I should mention that I really, really love our vet. I don’t like very many people. In person. People IN PERSON, not so much. Online people, y’all are different and I’m fine with y’all. But our vet is an IN PERSON sort of person, obviously, and yet I still like him because he’s VERY good and that’s all that matters whenever I have occasion to be there. But he’s very weird.
I hadn’t seen him in awhile, since my mom had brought Duke in before, and I try to avoid being The Grownup Who Has to Take Cats to the Vet. (that grownup’s name is Mike, and I try not to be him, because I’m not very good at it. I’d have to learn to like shooting things, be willing to man up around any vomit-y mess that needs to be cleaned up, talk to people, and also kill spiders. I don’t do any of that. He’s very helpful.)
The vet asks me why I’m there, and then immediately interrupts me and says, “You’re that writer.”
“Mmm.” Not a real coherent or terribly successful one, but yeah sorta. He always does this. He asked me once ages ago what I do, and for some reason I said that and really why bother I should just say I’m a mom because it seems so much more true, but ever since then he always mentions it.
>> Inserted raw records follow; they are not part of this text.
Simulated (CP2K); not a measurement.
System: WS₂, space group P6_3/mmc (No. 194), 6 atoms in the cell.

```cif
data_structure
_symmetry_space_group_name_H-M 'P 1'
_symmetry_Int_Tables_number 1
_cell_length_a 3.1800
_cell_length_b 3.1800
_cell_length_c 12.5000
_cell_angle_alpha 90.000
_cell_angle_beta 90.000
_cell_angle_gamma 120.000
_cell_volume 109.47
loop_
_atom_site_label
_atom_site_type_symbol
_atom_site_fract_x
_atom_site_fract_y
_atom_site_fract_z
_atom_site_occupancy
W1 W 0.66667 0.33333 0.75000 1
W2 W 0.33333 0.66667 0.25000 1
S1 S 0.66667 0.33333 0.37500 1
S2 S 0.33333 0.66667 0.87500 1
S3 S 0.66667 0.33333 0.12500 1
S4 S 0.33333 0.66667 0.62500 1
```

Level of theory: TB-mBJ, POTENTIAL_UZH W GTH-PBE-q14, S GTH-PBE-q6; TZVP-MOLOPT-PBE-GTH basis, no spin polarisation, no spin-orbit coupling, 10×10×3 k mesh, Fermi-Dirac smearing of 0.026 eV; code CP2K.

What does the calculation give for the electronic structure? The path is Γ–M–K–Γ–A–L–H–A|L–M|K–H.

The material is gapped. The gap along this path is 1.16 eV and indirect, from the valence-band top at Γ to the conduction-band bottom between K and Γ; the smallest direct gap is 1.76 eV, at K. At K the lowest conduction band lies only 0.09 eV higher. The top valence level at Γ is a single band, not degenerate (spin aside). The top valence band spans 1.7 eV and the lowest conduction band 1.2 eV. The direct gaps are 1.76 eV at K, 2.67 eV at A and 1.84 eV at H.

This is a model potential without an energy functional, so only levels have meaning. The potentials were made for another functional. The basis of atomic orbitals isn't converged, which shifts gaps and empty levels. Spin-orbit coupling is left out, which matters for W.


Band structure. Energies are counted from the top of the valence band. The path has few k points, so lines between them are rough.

He leaves it at that, so I go on about Duke and the Yelping In the Night And We Can’t Stand It Tail Pain of 2010. We talk. Duke shivers with pain and nerves. The vet goes into the hall and discusses something with an assistant, and quotes a Steve McQueen line. He returns.
“Does she know who Steve McQueen is?” I barely know who he is, and the assistant looked to be about 20.
He shrugged and laughed. He is the sort who often says things that no one else would understand, but it seems important for him to do it anyway. And his assistants usually wait it out, smile, and then go about their business.
We discuss the Tail Pain of 2010 more, and he stops me, midsentence. “Wait.” He holds up a hand. “You’re being so demure and polite and that really doesn’t work for me.”
SEE? I told you he was weird. Also? I might need to rethink that cardigan.
I smiled and waited.
He turned away and pulled a black case from his pocket. He opened it, took out a pair of hearing aids and put them in. “There. Now. As you were saying.”
But right then a pit bull without a collar or a leash ran in and sniffed Duke, who handled it well considering the Tail Pain of 2010, and when the pit bull twinkled in front of Duke, Duke retaliated with twice as much twinkle. An assistant wearing scrubs ran in after the dog, then pulled him out into the hall and directed him away. As she did this, in an awkward bending over, running with arms outstretched motion, her scrub pants seemed to fall and half of her very tanned butt was exposed. I kinda thought this was funny. Duke did not. He thought it was not demure and not polite, and winning the twinkle war with a pit bull isn’t THAT big a win when you’re three times his size. I was busy wondering the important stuff like how and why is that girl’s butt SO tanned in January?
Anyway. It’s a muscle spasm thing that should stop soon. The new drugs are working. We squish the pills into balls made of shredded cheese. Which is fine except that any time anyone even TOUCHES a bag of shredded cheese for any non-dog-related reason at all, Duke has to come running and stare you down like, “Yo? My MEDS. I think you were going to give me some MEDS, lady. Hurry up, the withdrawals are kicking in.” And then he shakes just to be dramatic.
He did this yesterday when I got out the cheese for making mac and cheese — not his special cheesy drug balls — and he was following me around the kitchen getting more and more impatient. He and I had a brief talk about the value of being demure and polite and having a tan butt.
We agreed he’s got one out of the three, and that’ll just have to do.





9:22 pm
Seriously…you have some of the funniest phrases ever. I’m pretty sure “special cheesy drug balls” is something I won’t have the opportunity to say but I might try to find a reason to. Haha. Very funny post!
10:54 am
Oh! My side hurts I’m lauphing so hard! I’ve been busy, so I had four of your posts to catch up on in Google Reader and I sat down to do just that today. So glad I did. You have turned my morning from one where I’m saying “Get. Back. In. The. Naughty CHAIR!” to one where I’m lauphing out loud to the computer. Thanks. I needed that!
11:24 am
Oh, and I wanted to let you know that I did a small review on your book at my blog. Here’s the link…
http://cmerie.blogspot.com/2010/01/recommendation.html
4:52 pm
Hilarious! Be warned though, the cheese thing will never end. We gave our dog cheesy drug balls for a while about 6 months ago and she still begs every single time I pull cheese out of the fridge. Of course, it probably doesn’t help that I usually (okay, always) give her a little bite.
Oh, and you ARE a writer. Your job as a mom will always be the most important, of course. But I’ve read your book and you are definitely a writer.